I’ll admit it: I was the student that tipped the teacher off that half of our English class, including me, was using Sparknotes to “read” Twelfth Night by Shakespeare, instead of actually reading the text itself. The site, which offered cliff notes and summary of books on a chapter by chapter basis, was the best way to review novels before a quiz — or, was the best last-minute savior if you procrastinated too much and never got around to opening the book in the first place.
History in mind, it makes sense that the creators of everyone’s favorite procrastination tool, Sparknotes, are getting noticed by an edtech unicorn. Litcharts, an offshoot of Sparknotes, got scooped up today by a newly-minted edtech unicorn, Course Hero. The price of the deal was undisclosed. That said, Course Hero last raised an $80 million Series B in August 2020, and assumedly a portion of that check went to this deal.
The creators of Sparknotes, Ben Florman and Justin Kestler, created LitCharts as an extension of their initial success. LitCharts gives notes, definitions, translations, on over 2,000 literary texts. Similar to Sparknotes, LitCharts is all about making complex passages less complex. Grauer estimates that about 30% of LitCharts’ subscribers are teachers and educators.
“We want to make sure that we have the best solution for a specific area, and then at the right moment in time, be able to make a really authentic recommendation of another tool or another offering that can be helpful for you [as a student],” Grauer said, of Course Hero’s long-term ambition. That webbing – or connecting students from one resource to another – could be one of the benefits of virtual education, because there is essentially a history log of every error, stumble, and pause that a student makes as they’re going through a lesson.
The heart of Course Hero, per founder Andrew Grauer, is to create a question and answer platform with extreme levels of specificity for students. It sells subscriptions to students, which unlock access to all of its learning and teaching content, which include course-specific material created by teachers and publishers. Naturally, a big part of Course Hero’s strategy is to offer material on common subjects that students struggle with – English being one of those subjects.

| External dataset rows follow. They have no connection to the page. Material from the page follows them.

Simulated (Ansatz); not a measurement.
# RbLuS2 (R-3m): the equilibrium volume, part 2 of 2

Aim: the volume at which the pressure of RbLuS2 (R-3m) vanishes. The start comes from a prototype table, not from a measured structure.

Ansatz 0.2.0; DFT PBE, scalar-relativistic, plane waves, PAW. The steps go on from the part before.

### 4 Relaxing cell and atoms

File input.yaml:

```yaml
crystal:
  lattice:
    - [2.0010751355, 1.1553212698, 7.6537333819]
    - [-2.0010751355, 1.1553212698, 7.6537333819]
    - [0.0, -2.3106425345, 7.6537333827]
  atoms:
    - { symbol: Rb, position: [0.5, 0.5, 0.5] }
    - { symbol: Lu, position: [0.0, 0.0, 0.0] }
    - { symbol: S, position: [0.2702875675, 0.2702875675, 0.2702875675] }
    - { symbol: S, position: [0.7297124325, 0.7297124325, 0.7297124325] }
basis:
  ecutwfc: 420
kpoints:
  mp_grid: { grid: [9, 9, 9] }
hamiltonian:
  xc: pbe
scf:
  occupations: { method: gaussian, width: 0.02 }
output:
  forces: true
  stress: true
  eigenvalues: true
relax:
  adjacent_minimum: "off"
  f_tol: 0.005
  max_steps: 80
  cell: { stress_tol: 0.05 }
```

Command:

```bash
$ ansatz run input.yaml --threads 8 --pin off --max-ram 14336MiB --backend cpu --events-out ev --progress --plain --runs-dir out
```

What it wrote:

“We’ve been looking at the data on the platform, and where students are actually getting stuck the most, where they need the most help, and where they are asking the most questions,” said Grauer. “And that’s quite informative.”
The company has been building out its literature library for the past five to six years. With LitCharts underneath its wing, Course Hero is putting a significant investment in its literature library, which is chockfull of videos, illustrations, and notes on texts.
This is Course Hero’s second acquisition in the past eight months. In October, Course Hero acquired Symbolab, an artificial intelligence-powered calculator that helps students answer and understand complex math questions. That deal helped bolster Course Hero’s math offering, and today’s acquisition should help Course Hero deepen its literature resources. Both of these brands will continue to operate independently – a choice that Grauer says is part of his operating thesis of supporting the “decentralized, empowerment of entrepreneurs.”
“If you centralize everything, maybe there’s power to that [since] it all looks the same, but actually in doing so many times do you can actually move slower, and not be able to move fast and make decisions and make progress towards the goal because you’re optimizing for so many small specific use cases,” he said. The two recent startups that Course Hero acquired have been operating for over a decade, and Grauer thinks that their scale and brand power is worth keeping as is, instead of forcing into an umbrella brand.
Across its various platforms, Course Hero estimates that it will hit between 2 million to 3 million paid subscribers this year, up from 1 million subcribers the year prior.